All of which makes it a little odd, I know, that I’m about to recommend a highly critical review, but (a) the author of the review cheerfully acknowledges that it’s a very fun movie and (b) the second he told me his criticisms of the movie’s racial politics (in a group-chat discussion months before the review came out in Current Affairs, back when we’d both just seen it in the theaters) my instant reaction was “yeah, good points, that all seems totally correct.”

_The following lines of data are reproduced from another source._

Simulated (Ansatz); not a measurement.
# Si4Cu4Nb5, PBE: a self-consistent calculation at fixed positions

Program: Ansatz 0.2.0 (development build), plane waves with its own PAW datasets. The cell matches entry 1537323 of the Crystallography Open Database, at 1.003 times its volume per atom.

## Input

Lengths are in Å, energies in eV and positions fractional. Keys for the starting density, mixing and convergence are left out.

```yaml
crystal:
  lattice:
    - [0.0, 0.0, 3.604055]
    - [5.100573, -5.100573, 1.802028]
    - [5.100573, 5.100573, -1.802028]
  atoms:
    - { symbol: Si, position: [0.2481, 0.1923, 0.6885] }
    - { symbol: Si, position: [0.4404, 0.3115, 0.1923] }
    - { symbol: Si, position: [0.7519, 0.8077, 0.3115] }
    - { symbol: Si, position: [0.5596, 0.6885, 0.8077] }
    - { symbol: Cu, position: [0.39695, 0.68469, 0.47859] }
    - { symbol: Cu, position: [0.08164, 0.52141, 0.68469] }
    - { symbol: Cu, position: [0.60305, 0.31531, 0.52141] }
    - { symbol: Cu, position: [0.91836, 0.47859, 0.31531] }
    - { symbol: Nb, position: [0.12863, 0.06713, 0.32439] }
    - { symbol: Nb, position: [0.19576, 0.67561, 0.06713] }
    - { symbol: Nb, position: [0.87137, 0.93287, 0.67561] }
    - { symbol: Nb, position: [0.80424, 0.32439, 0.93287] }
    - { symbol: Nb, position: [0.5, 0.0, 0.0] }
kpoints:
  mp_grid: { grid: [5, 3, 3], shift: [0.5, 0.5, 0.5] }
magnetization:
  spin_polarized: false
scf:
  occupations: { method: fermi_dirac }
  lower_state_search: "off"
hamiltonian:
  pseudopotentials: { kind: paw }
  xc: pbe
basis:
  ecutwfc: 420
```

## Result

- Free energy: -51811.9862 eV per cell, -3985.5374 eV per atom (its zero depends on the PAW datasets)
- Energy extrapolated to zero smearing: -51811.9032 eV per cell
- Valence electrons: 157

This is, I suppose, my way of saying that you shouldn’t take my endorsement of a negative review as “don’t see the movie, it’s trash.” Movies have levels. Enjoy it for what it is. God knows I’ve enjoyed myself watching a very long list of films with much worse politics than Sinners.1 But I also think Touré has Coogler’s racial ideology dead to rights. And honestly, even if you’ve never seen it, even if you have no interest in seeing it, you should read the review as a thoughtful and accessible reflection on the topics he uses Sinners to explore.

As a professor of African American history, whenever I come across a black-oriented historical movie, the first thing I think about is whether the film makes my job harder or easier. Films like A Soldier’s Story, Glory, 12 Years a Slave, and Free State of Jones have enriched our understanding of the complexities driving American race relations. These movies—along with independent films like Nothing But a Man and Killer of Sheep and David Simon’s brilliant television drama, The Wire—offer explorations of human frailties and vulnerabilities that are alive to the possibilities available to human beings in their distinct times and locations. As good art invariably does, each takes some artistic license. However, the filmmakers’ sensitivity to context helps them avoid the kinds of anachronistic cliches and character archetypes that treat contemporary values and aspirations as eternal truths.

Sadly, he argues, for all its very real virtues, “Coogler’s action-horror epic joins a long list of films that make it harder to teach the complex forces shaping the history of race in the United States.”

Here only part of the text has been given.